On 5 November, the governor of Gujarat OP Kohli accorded his sanction to the Gujarat Local Authorities Law (Amendment) Bill 2009 that makes voting in local body elections in the state compulsory. Although, at first blush, the move appears to hold rare appeal—particularly to ideologues that view voting as a bounden duty of a citizen in a democratic polity—the law is plainly unconstitutional. The obligation imposed by the legislation, as a careful reading of the measure shows us, treads dangerously upon our most cherished, and constitutionally protected, liberties.
Ruling on a public interest litigation initiated by the People’s Union for Civil Liberties last year, the Supreme Court found that the constitution allows citizens the liberty to express themselves freely through the act of voting. This act would include the right to vote for any one of the contestants, the right to reject all contestants, and also the right to abstain from voting altogether. It was therefore that a direction was issued to the Election Commission to make a “NOTA”—“none of the above”—button available on every electronic voting machine.
The Supreme Court had correctly ruled in PUCL v. Union of India that abstaining from voting in an election is a form of expression, quite distinct from the right to participate in an election, and is therefore a liberty that is implicit in the right to freedom of expression. The act of non-participation, as the court found, is an expression, just as voting is, of a political opinion. No doubt, in certain circumstances, citizens might be under a moral obligation to participate in an election, but, as the political scientist Annabelle Lever has argued in a paper on compulsory voting, to allow that moral duty to permit coercive acts by the state aimed at compelling people to vote would amount to violating our individual liberties. The “rights to abstain, no less than rights of anonymous participation,” wrote Lever, “enable the weak, timid and unpopular to protest in ways that feel safe, and that require little coordination and few resources. These rights are necessary if politics is to protect people’s freedom and equality.”

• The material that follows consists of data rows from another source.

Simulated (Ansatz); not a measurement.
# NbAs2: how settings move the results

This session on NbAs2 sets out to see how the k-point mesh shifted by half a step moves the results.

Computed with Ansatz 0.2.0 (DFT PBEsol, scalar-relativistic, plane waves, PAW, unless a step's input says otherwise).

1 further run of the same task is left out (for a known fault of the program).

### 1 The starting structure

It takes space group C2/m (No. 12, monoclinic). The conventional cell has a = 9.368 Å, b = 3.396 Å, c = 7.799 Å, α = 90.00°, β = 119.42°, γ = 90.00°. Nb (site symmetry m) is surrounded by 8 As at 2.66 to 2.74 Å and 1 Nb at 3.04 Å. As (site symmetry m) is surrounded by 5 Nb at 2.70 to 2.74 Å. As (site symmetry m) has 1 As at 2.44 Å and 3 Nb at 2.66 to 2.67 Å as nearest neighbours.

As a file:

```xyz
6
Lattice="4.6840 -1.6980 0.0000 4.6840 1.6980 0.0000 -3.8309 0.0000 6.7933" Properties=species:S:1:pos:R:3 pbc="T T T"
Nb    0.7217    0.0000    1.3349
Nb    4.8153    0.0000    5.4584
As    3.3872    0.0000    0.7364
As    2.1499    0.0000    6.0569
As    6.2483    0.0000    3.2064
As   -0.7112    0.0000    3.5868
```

Supporters of compulsory voting argue that the measure isn’t necessarily antithetical to liberal ideas. The directive does not violate, in their reasoning, any rights or freedoms, and even if indeed it violates any individual rights, its societal benefits—and its purported contribution to democracy as a value—substantially outweigh the infraction of such liberties. The Belgian Political Scientist Justine Lacroix, for example, says thatthe “obligation to vote—far from being detrimental to individual liberties—may be envisioned as the necessary condition for the full exercise of equal liberty.” In her belief, the Rawlsian argument that people owe a moral duty to support just institutions provides laws that enforce compulsory voting a legitimate supremacy over any ethical rights that we might enjoy as individuals.
It might of course be plausibly argued by supporters of compulsory voting—as Lever has pointed out—that given that NOTA is today mandated, those inclined not to vote, possibly as a form of dissent, will be free to choose NOTA as an option, and therefore their rights remain free of infractions. That is, what is in reality being enforced by the Gujarat law isn’t as much compulsory voting as compulsory participation. But such an argument ignores the rationale—which the lawyer Gautam Bhatia has explicated—behind the Supreme Court’s decision. Just as one’s right to freedom of religion also includes the freedom to practice no religion, the right to vote, as a form of ethical choice, includes the right not to vote.